An interesting thing.
I have seen a few occasions when my DDS does not appear to give any output.
The old reliable power cycle usually fixes it.
It may be worth my while investigating the oscillator to see if it is slow starting.

As for calculating the tuning word I use a method which feels rather clunky, mathematically speaking but works well in the practical world.

I calculate the tuning words for each of 10MHz, 1MHz, 100kHz..... 10Hz, 1Hz . These values are stored as constants in the ASM file.

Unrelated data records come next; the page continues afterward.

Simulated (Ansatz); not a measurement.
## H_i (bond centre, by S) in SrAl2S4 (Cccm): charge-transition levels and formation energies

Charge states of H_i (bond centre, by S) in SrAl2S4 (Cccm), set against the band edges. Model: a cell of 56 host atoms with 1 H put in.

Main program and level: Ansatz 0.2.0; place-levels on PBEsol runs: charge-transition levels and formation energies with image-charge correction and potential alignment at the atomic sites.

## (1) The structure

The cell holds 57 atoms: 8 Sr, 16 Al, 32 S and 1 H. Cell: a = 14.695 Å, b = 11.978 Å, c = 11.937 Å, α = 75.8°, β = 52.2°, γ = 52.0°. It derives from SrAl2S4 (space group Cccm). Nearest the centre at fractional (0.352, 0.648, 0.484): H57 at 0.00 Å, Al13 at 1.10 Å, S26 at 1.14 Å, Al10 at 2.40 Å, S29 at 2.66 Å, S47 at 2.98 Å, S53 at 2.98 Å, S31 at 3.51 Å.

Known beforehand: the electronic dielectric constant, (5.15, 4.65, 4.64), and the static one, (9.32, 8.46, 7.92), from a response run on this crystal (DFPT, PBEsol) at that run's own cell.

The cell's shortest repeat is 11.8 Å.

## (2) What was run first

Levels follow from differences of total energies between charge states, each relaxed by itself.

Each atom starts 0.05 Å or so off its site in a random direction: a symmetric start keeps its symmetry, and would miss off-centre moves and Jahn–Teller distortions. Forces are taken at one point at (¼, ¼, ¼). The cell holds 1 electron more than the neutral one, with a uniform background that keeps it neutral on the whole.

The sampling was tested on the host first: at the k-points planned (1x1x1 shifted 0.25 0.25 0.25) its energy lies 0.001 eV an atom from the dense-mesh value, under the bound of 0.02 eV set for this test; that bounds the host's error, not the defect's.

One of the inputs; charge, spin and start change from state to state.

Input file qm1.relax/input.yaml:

The frequency I want is saved in registers, one register for 10s of MHz, one register for 1s of MHz ... one register for 1s of Hz.

Say I want a frequency of 14.123 MHz, I add the 10MHz value to the tuning word, add the 1MHz value four times, the 100kHz value once, the 10kHz value twice, and the 1kHz value three times.

The tuning word is then sent to the AD9850, an out pops 14.313Mhz.
(on edit, What am I smoking here? I should have said 14.123 MHz. Am I going crazy?)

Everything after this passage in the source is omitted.